Back in the 1970s there was a movement to create a relationship-neutral title for women. “Mr.” for men was already relationship-neutral. A man was Mister whether he was married or single. Women were Miss until they married and became titled Mrs. So we came up with Ms., a female form of Mr., which did not indicate whether the woman was married or not.
Fast forward to 2014. I was on a mock jury. The presenter, an intelligent, educated millennial, surprised me by assuming that a woman who had chosen the “Ms.” title on an application form was declaring herself to be single. Somehow Ms. has come to be viewed by some as a shorter way of writing Miss, an unmarried woman.
At first this disturbed me, since I was there for the fuss involved in getting a relationship-neutral title accepted. Then I thought about it. Our culture clearly still cares whether a woman is married or not, more than they care whether a man is. We want the label right up front, so the neutral label has at least partly reverted to a relationship indicator.
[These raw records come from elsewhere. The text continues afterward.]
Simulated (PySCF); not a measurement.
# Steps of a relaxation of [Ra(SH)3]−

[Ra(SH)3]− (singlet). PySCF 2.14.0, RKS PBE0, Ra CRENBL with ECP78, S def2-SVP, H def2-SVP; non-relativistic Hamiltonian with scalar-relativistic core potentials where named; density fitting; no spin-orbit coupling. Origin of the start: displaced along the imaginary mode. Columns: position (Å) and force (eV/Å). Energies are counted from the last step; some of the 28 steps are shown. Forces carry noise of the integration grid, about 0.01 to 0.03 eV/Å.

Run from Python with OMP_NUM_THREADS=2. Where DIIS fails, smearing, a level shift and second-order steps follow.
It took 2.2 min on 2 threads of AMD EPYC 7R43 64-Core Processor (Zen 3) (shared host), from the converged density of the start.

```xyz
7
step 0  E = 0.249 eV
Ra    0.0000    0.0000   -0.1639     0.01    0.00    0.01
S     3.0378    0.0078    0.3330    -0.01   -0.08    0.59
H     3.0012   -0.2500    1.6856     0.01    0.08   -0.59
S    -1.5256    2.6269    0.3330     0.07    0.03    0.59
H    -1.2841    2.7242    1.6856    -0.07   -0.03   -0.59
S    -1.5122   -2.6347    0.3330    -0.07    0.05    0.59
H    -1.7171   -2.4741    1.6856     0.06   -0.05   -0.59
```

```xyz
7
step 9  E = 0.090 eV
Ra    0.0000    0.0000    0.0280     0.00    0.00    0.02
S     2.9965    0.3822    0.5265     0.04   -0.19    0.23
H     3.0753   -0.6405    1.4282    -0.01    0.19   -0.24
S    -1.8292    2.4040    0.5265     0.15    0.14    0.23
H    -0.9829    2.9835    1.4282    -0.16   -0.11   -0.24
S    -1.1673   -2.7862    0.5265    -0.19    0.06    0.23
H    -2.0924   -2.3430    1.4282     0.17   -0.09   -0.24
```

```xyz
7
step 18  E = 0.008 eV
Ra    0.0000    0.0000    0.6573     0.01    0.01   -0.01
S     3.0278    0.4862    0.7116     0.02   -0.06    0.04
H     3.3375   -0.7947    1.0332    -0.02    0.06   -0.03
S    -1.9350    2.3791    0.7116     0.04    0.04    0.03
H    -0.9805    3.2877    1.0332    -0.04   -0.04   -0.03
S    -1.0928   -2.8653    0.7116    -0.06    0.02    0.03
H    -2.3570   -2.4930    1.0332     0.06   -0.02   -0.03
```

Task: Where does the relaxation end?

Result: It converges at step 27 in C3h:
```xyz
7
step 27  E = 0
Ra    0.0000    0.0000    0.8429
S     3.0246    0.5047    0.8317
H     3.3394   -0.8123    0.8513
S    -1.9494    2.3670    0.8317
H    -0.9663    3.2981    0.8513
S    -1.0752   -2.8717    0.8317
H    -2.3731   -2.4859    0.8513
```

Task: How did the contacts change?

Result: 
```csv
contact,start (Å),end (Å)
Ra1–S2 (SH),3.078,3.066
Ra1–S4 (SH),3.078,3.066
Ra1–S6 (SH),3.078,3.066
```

Compare this to the Japanese method. In Japan, everyone is addressed with the respectful title of “san.” Except for family and very close friends, all are referred to by their last name, and the title san. Brack-san, Smith-san. If there are two Smiths present, then John-Smith-san and Sue-Smith-san. Not only relationship-neutral, but gender and age neutral as well.
Too bad I don’t have the energy to start another social movement to get us all using san. It wouldn’t last anyway, we still want to categorize people and put the label on right up front.